The robust estimate analysis is conservative across all types of aperiodic noise, showing a rate of false positives that is consistently below 0.05, and the AR surrogate method is conservative for some types of aperiodic noise (Fig. 3a). However, these methods must be preferred over shuffling in time, which inflates the rate of type I errors.

Alternative methods recover true oscillations

We can avoid false positive results by using analysis methods that do not rely on shuffling in time (the AR surrogate and robust estimate methods). Can these alternative methods also recover true oscillations in behaviour? To find out, I simulated experiments by combining random walk noise with sinusoidal modulation. These simulations examine the rate of statistically significant results as a function of the frequency and amplitude of behavioural oscillations. Amplitude was coded as the difference in accuracy between peaks and troughs of the idealized oscillation. For example, with amplitude 0.2, accuracy oscillates between 0.4 and 0.6.

These analyses report the proportion of simulated experiments that successfully recovered the behavioural oscillation. This measure is akin to an estimate of experimental power, assuming behavioural data include random walk background noise. Both the AR surrogate method and the robust estimate method successfully recover true oscillations in simulated behaviour. These methods most effectively recover oscillations at higher frequencies and higher amplitudes (Fig. 4a,b) and recover few behavioural rhythms below 4 Hz or below an amplitude of 0.2. The AR surrogate method outperformed the robust estimate method above 3 Hz, but the robust estimate method performed slightly better at 2–3 Hz (Fig. 4c). Neither method reliably identified oscillations at 2–3 Hz, near the frequency resolution in these experiments.

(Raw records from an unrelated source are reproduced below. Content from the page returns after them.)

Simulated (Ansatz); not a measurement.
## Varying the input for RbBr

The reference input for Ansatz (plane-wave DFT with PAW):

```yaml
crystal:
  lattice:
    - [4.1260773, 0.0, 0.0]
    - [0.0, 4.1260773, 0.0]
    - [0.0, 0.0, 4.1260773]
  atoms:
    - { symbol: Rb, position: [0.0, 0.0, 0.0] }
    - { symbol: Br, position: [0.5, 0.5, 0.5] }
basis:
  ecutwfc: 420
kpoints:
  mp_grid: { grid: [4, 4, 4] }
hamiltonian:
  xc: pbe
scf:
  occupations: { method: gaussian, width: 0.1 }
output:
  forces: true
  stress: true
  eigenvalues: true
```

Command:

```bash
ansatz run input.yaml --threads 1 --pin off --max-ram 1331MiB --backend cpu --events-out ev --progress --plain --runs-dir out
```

Fig. 4: The AR surrogate and robust estimate methods recover oscillations in simulated behaviour.
figure 4

a, Proportion of simulated experiments that correctly recover an oscillation when analysed with the AR surrogate method, plotted as a function of the frequency and amplitude of behavioural oscillations. The colours correspond to the proportion of experiments that found significant oscillations in behaviour at P < 0.05. Each cell shows the results from 1,000 simulated experiments. b, As in a, but analysed with the robust estimate method. c, Difference in the proportion of recovered oscillations between the AR surrogate and robust estimate methods. Positive values correspond to higher experimental power for the AR surrogate method, and negative values to higher experimental power for the robust estimate method. dg, The frequency of reconstructed oscillations is highly accurate across all analysis methods. The mean frequency of recovered oscillations is shown separately for each analysis method: the Landau and Fries method (d), the Fiebelkorn et al. method (e), the robust estimate method (f) and the AR surrogate method (g). hk, Ratio of correct positive results to false positives. The detection ratio is computed as the proportion of significant results when the simulated data include oscillations, divided by the proportion of significant false positives when the data do not include oscillations. The ratio is plotted as a function of the frequency and amplitude of simulated behavioural oscillations, shown separately when analysed using the Landau and Fries method (h), the Fiebelkorn et al. method (i), the robust estimate method (j) and the AR surrogate method (k). l, Violin plots of the distribution of errors of reconstructed frequencies for each analysis method. m, The absolute value of the error of reconstructed frequencies for each analysis method, averaged over each cell of the simulations. The error bars show 95% confidence intervals. n, Detection ratio for each analysis method. The centre line indicates the median, the box limits indicate the upper and lower quartiles, the whiskers indicate 1.5 × the interquartile range up to the minimum and maximum, and the points indicate outliers.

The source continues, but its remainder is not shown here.